Pattern 3: Correlate with Maps, Stream Summaries

Kernel stores correlation state in maps (e.g., start timestamps).
On completion, kernel emits a compact summary event to a ring buffer.
User space aggregates summaries.

This avoids streaming large raw sequences while still producing per-request measurements.

Mind Map: Choosing Between Maps and Ring Buffers

- Maps and Ring Buffers - Maps - Persistent state - Keyed by identity or correlation id - Use cases - Counters - Histograms - Correlation state - Stack aggregation - Risks - High cardinality keys - Memory growth without eviction - Ring Buffers - Streaming events - Kernel writes, user space reads - Use cases - Sampling hits - Short markers - Completion summaries - Risks - Consumer lag causes drops - Event loss affects exactness - Data Flow Patterns - Stream then aggregate - Aggregate in kernel then export - Correlate with maps then stream summaries

Example: Correlating Request Duration

Suppose you want request latency without modifying the application. You capture a start event and an end event. The kernel needs a place to remember the start time until the end arrives.

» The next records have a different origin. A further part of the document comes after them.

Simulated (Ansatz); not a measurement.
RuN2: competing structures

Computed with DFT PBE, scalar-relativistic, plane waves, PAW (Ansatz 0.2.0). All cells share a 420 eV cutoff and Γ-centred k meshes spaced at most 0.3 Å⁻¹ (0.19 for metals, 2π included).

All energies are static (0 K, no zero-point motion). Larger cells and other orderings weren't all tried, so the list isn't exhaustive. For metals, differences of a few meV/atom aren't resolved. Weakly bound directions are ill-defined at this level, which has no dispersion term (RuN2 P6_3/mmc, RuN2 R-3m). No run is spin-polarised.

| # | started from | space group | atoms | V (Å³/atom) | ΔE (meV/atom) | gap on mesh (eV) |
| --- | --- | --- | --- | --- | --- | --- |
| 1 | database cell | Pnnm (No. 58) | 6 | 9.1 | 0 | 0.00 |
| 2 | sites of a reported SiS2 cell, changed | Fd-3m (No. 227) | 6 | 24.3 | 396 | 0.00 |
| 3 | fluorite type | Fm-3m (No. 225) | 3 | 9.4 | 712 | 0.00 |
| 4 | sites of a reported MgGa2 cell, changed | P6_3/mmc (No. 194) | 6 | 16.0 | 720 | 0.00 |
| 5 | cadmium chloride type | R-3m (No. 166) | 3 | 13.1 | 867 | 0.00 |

Use a map keyed by request_id to store start_ns.
On end, compute duration_ns = now - start_ns.
Emit a small event to a ring buffer containing (pid, tid, request_id, duration_ns).

User space reads duration events and builds a histogram by duration bucket. The kernel never stores the full request history, only the minimal correlation state.

Example: Stack Sampling with Minimal Kernel Work

For CPU profiling, you often sample at a fixed rate. Each sample needs to record “what stack did we see?”

Use a map to count samples per stack_id.
Optionally also emit a ring-buffer event for debugging or sampling verification.

If you only need the final profile, you can skip ring-buffer emission entirely and export the stack count map periodically. If you want to validate sampling behavior live, stream a small subset of samples.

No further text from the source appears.